25

How can one access NS attributes through using ElementTree?

With the following:

<data xmlns="http://www.foo.net/a" xmlns:a="http://www.foo.net/a" book="1" category="ABS" date="2009-12-22">

When I try to root.get('xmlns') I get back None, Category and Date are fine, Any help appreciated..

Melchior
  • 251
  • 1
  • 3
  • 3
  • 3
    I can't answer your question - but having struggled against this shortcoming for a couple of days I'm prepared to claim that it isn't possible using with the current ElementTree API. In my application I needed to detect whether an xmlns:xlink attribute already existed on the root element, and if not, add it. It's not possible to test whether an xmlns attribute already exists and what is more, ElementTree is happy to add it twice if you try. Since either zero or two identical xmlns attributes in the same element cause an error in most XML consumers this make ElementTree very difficult to use. – Rob Smallshire Aug 17 '11 at 19:02
  • This is a very relevant answer now: [from 2017 timeframe](https://stackoverflow.com/a/42372404/13719735) – analytical_prat Aug 04 '22 at 12:32

3 Answers3

18

I think element.tag is what you're looking for. Note that your example is missing a trailing slash, so it's unbalanced and won't parse. I've added one in my example.

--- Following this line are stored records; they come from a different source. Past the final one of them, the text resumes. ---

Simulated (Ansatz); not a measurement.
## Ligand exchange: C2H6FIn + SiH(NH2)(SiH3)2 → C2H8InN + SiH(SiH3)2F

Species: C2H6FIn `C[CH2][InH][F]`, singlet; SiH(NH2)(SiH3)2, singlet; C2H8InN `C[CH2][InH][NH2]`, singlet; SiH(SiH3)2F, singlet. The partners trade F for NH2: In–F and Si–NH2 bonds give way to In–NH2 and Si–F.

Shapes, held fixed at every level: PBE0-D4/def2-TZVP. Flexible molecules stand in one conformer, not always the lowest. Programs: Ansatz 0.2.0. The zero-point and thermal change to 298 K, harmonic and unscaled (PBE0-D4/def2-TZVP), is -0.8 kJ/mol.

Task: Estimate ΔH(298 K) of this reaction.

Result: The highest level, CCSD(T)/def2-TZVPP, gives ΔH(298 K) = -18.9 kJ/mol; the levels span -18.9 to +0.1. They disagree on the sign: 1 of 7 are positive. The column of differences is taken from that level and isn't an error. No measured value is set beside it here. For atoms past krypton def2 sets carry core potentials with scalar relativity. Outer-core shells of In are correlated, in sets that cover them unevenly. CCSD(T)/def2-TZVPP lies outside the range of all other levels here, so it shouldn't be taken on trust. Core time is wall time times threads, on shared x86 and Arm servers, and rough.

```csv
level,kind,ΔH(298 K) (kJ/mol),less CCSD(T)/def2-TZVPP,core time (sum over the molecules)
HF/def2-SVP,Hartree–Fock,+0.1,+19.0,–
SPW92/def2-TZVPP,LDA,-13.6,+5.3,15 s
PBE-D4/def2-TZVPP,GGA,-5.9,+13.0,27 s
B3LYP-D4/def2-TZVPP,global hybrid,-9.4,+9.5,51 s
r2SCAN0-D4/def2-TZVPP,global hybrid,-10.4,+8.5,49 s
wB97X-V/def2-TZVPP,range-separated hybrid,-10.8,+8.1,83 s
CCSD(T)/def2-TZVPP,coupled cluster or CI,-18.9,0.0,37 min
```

>>> from xml.etree import ElementTree as ET
>>> data = '''<data xmlns="http://www.foo.net/a"
...                 xmlns:a="http://www.foo.net/a"
...                 book="1" category="ABS" date="2009-12-22"/>'''
>>> element = ET.fromstring(data)
>>> element
<Element {http://www.foo.net/a}data at 1013b74d0>
>>> element.tag
'{http://www.foo.net/a}data'
>>> element.attrib
{'category': 'ABS', 'date': '2009-12-22', 'book': '1'}

If you just want to know the xmlns URI, you can split it out with a function like:

def tag_uri_and_name(elem):
    if elem.tag[0] == "{":
        uri, ignore, tag = elem.tag[1:].partition("}")
    else:
        uri = None
        tag = elem.tag
    return uri, tag

For much more on namespaces and qualified names in ElementTree, see effbot's examples.

gitaarik
  • 42,736
  • 12
  • 98
  • 105
Jeffrey Harris
  • 3,480
  • 25
  • 30
  • 20
    Why is there not a function like this in the library? It seems like every xml file with a namespace would need it. Am I missing it? – Clutch May 03 '10 at 14:57
  • @clutch I am wondering the same thing. Anyone know a reason why? – Santa Aug 23 '10 at 21:13
  • @rednaw, I'm not convinced split is better. Partition is guaranteed to return a tuple of exactly three elements, split can return an arbitrary number of elements. In practice it would be syntactically invalid to have anything but one closing curly brace, but still. I think partition is better. – Jeffrey Harris Jun 30 '17 at 19:48
14

Look at the effbot namespaces documentation/examples; specifically the parse_map function. It shows you how to add an *ns_map* attribute to each element which contains the prefix/URI mapping that applies to that specific element.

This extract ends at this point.